Computer Crime 101: What Every Accountant Should Know
Computer crime in America is not a new phenomenon. It has existed in some form since the advent of computers in the 1950s. However, an alarming development is the extent of reported computer crime linked to extremely large monetary losses. In a 1984 American Bar Association survey, 72 respondents reported losses to computer crime totaling in excess of $145 million. A study conducted in 1986 for the Insurance Counsel Journal placed the estimated annual losses to computer crime between $100 million and $300 million.
In the state of Texas, computer crime is defined by Chapter 33 of the Texas Penal Code, enacted as of September 1, 1985 by the 69th Legislature. Prior to this time, cases of "computer crime" were prosecuted under other criminal statutes such as embezzlement, larceny and fraud. The original statue was amended in 1989 and again in 1993, resulting in the current statute consisting of four sections -- Definitions, Breach of Computer Security, Defenses, and Assistance by Attorney General.
Why do accountants need to know about computer crime? SAS No. 54, Illegal Acts by Clients, requires that external auditors inquire of management regarding "the client's policies relative to the prevention of illegal acts." While SAS No. 54 recognizes that audits conducted in accordance with GAAS are not specifically designed to detect illegal acts and that determination of the legality of an action is beyond the scope of an auditor's expertise, knowledge of typical computer crimes and the computer crime laws can help an auditor recognize potential illegal acts. Internal auditors are required by the Standards for the Professional Practice of Internal Auditing to possess an appreciation of fundamental concepts including computerized information systems. "An appreciation means the ability to recognize the existence of problems or potential problems and to determine the further research to be undertaken or the assistance to be obtained" (§ 250.01.4).

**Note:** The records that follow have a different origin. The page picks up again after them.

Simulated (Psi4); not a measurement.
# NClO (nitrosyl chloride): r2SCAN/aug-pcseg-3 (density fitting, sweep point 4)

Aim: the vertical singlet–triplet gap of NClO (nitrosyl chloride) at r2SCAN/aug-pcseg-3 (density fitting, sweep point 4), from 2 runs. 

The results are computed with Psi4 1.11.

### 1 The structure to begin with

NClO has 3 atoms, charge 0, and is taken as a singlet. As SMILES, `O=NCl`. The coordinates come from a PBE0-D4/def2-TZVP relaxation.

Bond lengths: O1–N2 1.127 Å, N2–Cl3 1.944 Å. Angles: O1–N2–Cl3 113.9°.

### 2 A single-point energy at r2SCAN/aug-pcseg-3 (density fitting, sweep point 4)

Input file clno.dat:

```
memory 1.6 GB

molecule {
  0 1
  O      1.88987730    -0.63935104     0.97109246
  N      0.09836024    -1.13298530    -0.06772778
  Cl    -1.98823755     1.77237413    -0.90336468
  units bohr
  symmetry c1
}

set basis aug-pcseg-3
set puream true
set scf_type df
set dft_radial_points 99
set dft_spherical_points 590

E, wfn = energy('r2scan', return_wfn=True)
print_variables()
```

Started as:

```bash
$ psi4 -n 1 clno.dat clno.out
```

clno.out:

Computer technology is growing at an increasing rate. If companies want to remain competitive, they must remain abreast and take advantage of technological developments. However, management must recognize that a change in technology impacts an organization from many different sides. Widespread access to information has its costs and benefits. Minimizing the costs and maximizing the benefits must come through continual education not only in technology, but also in its impact on an organization's control system. Auditors can be leaders in this education process because of their expertise in control issues.